Does your company utilize a rubric for evaluating job candidates? If not, it’s time to start.
Using a hiring rubric or similar tool (like a job candidate evaluation form) is a wonderful way to evaluate job candidates to identify who to hire. It gives your hiring team the ability to easily compare candidates side by side, especially as it relates to the key functions of the job you are hiring.
Understanding how to evaluate a candidate in a job interview is crucial to finding the right hire. Standardizing the process can also help with each hiring step.
There are three things an organization can do fairly easily that will dramatically improve the hiring process for the company and the talent they meet with. Let’s think of them as a step-by-step plan.
The hiring lead, along with key constituents, should iron out the experience, skills, and behaviors required for the role, including those that may be learned on the job.
Knowing which skills may be learned by a new hire is important to determine especially if the role is highly specialized. Hiring teams might try to find a unicorn that has the exact right type of experience, which will likely slow the search down. By being open to possibility and potential, the hiring team will be able to cast a wider net and likely accelerate the pace of the search.
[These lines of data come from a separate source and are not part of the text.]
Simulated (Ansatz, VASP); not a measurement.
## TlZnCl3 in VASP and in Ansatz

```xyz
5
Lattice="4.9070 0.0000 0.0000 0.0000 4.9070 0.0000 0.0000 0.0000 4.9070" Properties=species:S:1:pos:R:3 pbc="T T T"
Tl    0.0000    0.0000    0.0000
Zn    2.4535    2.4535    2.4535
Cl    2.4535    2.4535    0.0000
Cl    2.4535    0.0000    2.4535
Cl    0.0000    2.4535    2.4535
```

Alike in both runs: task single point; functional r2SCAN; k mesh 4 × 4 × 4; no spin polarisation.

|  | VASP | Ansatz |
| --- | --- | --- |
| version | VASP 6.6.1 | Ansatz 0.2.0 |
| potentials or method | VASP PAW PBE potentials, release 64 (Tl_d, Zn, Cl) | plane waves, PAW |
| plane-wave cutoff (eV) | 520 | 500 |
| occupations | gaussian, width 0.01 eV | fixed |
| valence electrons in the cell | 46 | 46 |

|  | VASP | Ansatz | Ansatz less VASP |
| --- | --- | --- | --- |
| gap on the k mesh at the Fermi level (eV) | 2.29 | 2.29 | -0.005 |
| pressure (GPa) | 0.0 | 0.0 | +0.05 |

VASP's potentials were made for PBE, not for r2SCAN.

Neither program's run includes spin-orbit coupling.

Prior to launching the search it is critical that a rubric for evaluating job candidates, sometimes called a feedback matrix, be created. This will help the hiring team to be sure that each candidate is evaluated in the same way.
A matrix, along with standardized job interview questions will help remove bias from the interview process, ensures that candidates are evaluated based on their own merit and not against one another.
Finally, structure the interviews so that each interviewer in the search committee knows exactly what they should be focusing on when evaluating job candidates. Candidates often find themselves answering the same questions over and over again. By taking this step, you’ll be sure that the hiring team will get a broader understanding of the candidate (and you’ll decrease the chance of bias creeping into the process).
Hiring a new team member is one of the most important things we do in business. The right hire can solve problems, improve morale, and shape a team on a day-to-day basis.
Hiring should be about more than just past work skills and experience. You might benefit from assessing a candidate’s soft skills and potential corporate cultural fit before making a hiring decision. A standardized evaluation process can help in every way.